Wednesday, February 4, 2026

JPMorgan and Deutsche Bank Say Gold’s Drop Is a Buying Opportunity, Call It a Mere Correction

Input
2026-02-03 02:58:01
Updated
2026-02-03 02:58:01
[The Financial News]

Gold prices extended their decline on the 2nd (local time), but JPMorgan Chase & Co. and Deutsche Bank AG described the weakness as a bargain-hunting opportunity and recommended buying. (Associated Press (AP) and Newsis)

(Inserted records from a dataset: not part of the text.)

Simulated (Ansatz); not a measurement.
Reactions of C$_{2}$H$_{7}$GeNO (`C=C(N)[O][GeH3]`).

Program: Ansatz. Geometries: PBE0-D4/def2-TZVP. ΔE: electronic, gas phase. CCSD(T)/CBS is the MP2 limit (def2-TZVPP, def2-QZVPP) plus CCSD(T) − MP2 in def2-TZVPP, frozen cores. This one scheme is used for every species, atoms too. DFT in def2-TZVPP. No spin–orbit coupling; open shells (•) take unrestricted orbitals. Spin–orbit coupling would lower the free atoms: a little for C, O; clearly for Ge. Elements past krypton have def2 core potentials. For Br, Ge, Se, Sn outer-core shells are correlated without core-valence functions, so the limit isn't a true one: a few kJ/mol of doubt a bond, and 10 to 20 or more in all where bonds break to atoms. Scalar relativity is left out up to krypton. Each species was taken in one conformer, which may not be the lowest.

Gold has been falling since “hawk” Kevin Warsh was nominated as the next chair of the Federal Reserve System (the Fed).
Front-month April gold futures fell $62.80, or 1.32%, on the 2nd (local time) from the previous session to trade at $4,682.30 per ounce. On the 30th of last month, they had already plunged 11% on the shock of Warsh’s nomination.
The $5,000-per-ounce level, which gold had recently broken through with strong momentum, has now given way just as quickly.
President Donald John Trump’s decision to nominate Warsh as successor to Jerome Hayden Powell, who steps down in May, has poured cold water on the furious rally in gold prices.
Warsh’s nomination has eased some market concern about damage to the Fed’s independence. However, given his past hawkish stance, investors now expect rate cuts to be less aggressive than Trump had hoped.
Even so, according to Morningstar, Inc., Consumer News and Business Channel (CNBC), and MarketWatch, Wall Street investment banks such as JPMorgan Chase & Co. and Deutsche Bank AG judge the recent slide in gold as a chance to buy on dips. They argue that as prices have fallen, gold’s upside potential has actually increased compared with before.
Gregory Shearer, a market strategist at JPMorgan Chase & Co., stated, “Despite the recent short-term volatility, the momentum behind the long-term rally has not been damaged.” He added, “At JPMorgan, we see the current trend toward portfolio diversification as clear, structural, and lasting, and on the back of this momentum we are confident that gold will continue to rise over the medium term.”
Shearer views the latest weakness as a springboard for further gains. He raised his year-end price target for gold to $6,300 per ounce, implying more than 30% upside from current levels.
“Gold remains a dynamic, multi-faceted portfolio hedge,” he said, predicting that “investor demand will prove more resilient than we previously expected.”
Gold is widely used as a hedge against inflation, geopolitical risks including threats to central bank independence, currency depreciation, and equity market downturns.
Deutsche Bank AG also expects gold prices to rebound. Analyst Michael Shu reaffirmed his year-end target of $6,000 per ounce, suggesting about 26% upside potential.
In a research note, Shu wrote, “The thematic drivers for gold remain positive, and the investment rationale for allocating to gold and precious metals is unlikely to change.” Given current market conditions, he said he does not expect gold prices to keep falling, stressing that the recent decline is not a precursor to a prolonged bear market like those seen in the 1980s or in 2013.
In the 1980s, gold collapsed after the Fed responded to two oil shocks with aggressive rate hikes. Then-Chair Paul Volcker raised the benchmark interest rate to as high as 20%.
In 2013, gold prices plunged 28% in a single year. The backdrop was the so-called taper tantrum, a market panic over monetary tightening. As the economy normalized after the financial crisis, expectations grew that the Fed’s quantitative easing (QE) would end, triggering the taper tantrum.
Today, however, Deutsche Bank AG judges that the situation is different: it is neither a time for the kind of rapid rate hikes seen in the 1980s, nor an environment likely to spark another taper tantrum. For that reason, the bank sees little chance that gold will enter a sustained downtrend.